ML/Pytorch/Basics/pytorch_simple_fullynet.py

"""
A simple walkthrough of how to code a fully connected neural network
using the PyTorch library. For demonstration we train it on the very
common MNIST dataset of handwritten digits. In this code we go through
how to create the network as well as initialize a loss function, optimizer,
check accuracy and more.

Programmed by Aladdin Persson
* 2020-04-08: Initial coding
* 2021-03-24: Added more detailed comments also removed part of
              check_accuracy which would only work specifically on MNIST.
* 2022-09-23: Updated with more detailed comments, docstrings to functions, and checked code still functions as intended.
"""

# Imports
import torch
import torch.nn.functional as F  # Parameterless functions, like (some) activation functions
import torchvision.datasets as datasets  # Standard datasets
import torchvision.transforms as transforms  # Transformations we can perform on our dataset for augmentation
from torch import optim  # For optimizers like SGD, Adam, etc.
from torch import nn  # All neural network modules
from torch.utils.data import (
    DataLoader,
)  # Gives easier dataset managment by creating mini batches etc.
from tqdm import tqdm  # For nice progress bar!

# Here we create our simple neural network. For more details here we are subclassing and
# inheriting from nn.Module, this is the most general way to create your networks and
# allows for more flexibility. I encourage you to also check out nn.Sequential which
# would be easier to use in this scenario but I wanted to show you something that
# "always" works and is a general approach.
class NN(nn.Module):
    def __init__(self, input_size, num_classes):
        """
        Here we define the layers of the network. We create two fully connected layers

        Parameters:
            input_size: the size of the input, in this case 784 (28x28)
            num_classes: the number of classes we want to predict, in this case 10 (0-9)

        """
        super(NN, self).__init__()
        # Our first linear layer take input_size, in this case 784 nodes to 50
        # and our second linear layer takes 50 to the num_classes we have, in
        # this case 10.
        self.fc1 = nn.Linear(input_size, 50)
        self.fc2 = nn.Linear(50, num_classes)

    def forward(self, x):
        """
        x here is the mnist images and we run it through fc1, fc2 that we created above.
        we also add a ReLU activation function in between and for that (since it has no parameters)
        I recommend using nn.functional (F)

        Parameters:
            x: mnist images

        Returns:
            out: the output of the network
        """

        x = F.relu(self.fc1(x))
        x = self.fc2(x)
        return x


# Set device cuda for GPU if it's available otherwise run on the CPU
device = torch.device("cuda" if torch.cuda.is_available() else "cpu")

# Hyperparameters
input_size = 784
num_classes = 10
learning_rate = 0.001
batch_size = 64
num_epochs = 3

# Load Data
train_dataset = datasets.MNIST(
    root="dataset/", train=True, transform=transforms.ToTensor(), download=True
)
test_dataset = datasets.MNIST(
    root="dataset/", train=False, transform=transforms.ToTensor(), download=True
)
train_loader = DataLoader(dataset=train_dataset, batch_size=batch_size, shuffle=True)
test_loader = DataLoader(dataset=test_dataset, batch_size=batch_size, shuffle=True)

# Initialize network
model = NN(input_size=input_size, num_classes=num_classes).to(device)

# Loss and optimizer
criterion = nn.CrossEntropyLoss()
optimizer = optim.Adam(model.parameters(), lr=learning_rate)

# Train Network
for epoch in range(num_epochs):
    for batch_idx, (data, targets) in enumerate(tqdm(train_loader)):
        # Get data to cuda if possible
        data = data.to(device=device)
        targets = targets.to(device=device)

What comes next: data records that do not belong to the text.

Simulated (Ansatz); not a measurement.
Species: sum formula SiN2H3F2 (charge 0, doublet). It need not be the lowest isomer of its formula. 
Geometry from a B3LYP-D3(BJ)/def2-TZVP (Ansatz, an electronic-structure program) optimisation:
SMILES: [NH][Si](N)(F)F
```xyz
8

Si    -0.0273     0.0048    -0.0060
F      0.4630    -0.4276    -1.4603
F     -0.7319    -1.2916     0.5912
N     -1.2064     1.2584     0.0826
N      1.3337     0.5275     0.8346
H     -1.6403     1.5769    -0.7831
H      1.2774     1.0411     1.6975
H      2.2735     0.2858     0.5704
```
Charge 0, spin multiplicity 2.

        # Get to correct shape
        data = data.reshape(data.shape[0], -1)

        # Forward
        scores = model(data)
        loss = criterion(scores, targets)

        # Backward
        optimizer.zero_grad()
        loss.backward()

        # Gradient descent or adam step
        optimizer.step()


# Check accuracy on training & test to see how good our model
def check_accuracy(loader, model):
    """
    Check accuracy of our trained model given a loader and a model

    Parameters:
        loader: torch.utils.data.DataLoader
            A loader for the dataset you want to check accuracy on
        model: nn.Module
            The model you want to check accuracy on

    Returns:
        acc: float
            The accuracy of the model on the dataset given by the loader
    """

    num_correct = 0
    num_samples = 0
    model.eval()

    # We don't need to keep track of gradients here so we wrap it in torch.no_grad()
    with torch.no_grad():
        # Loop through the data
        for x, y in loader:

            # Move data to device
            x = x.to(device=device)
            y = y.to(device=device)

            # Get to correct shape
            x = x.reshape(x.shape[0], -1)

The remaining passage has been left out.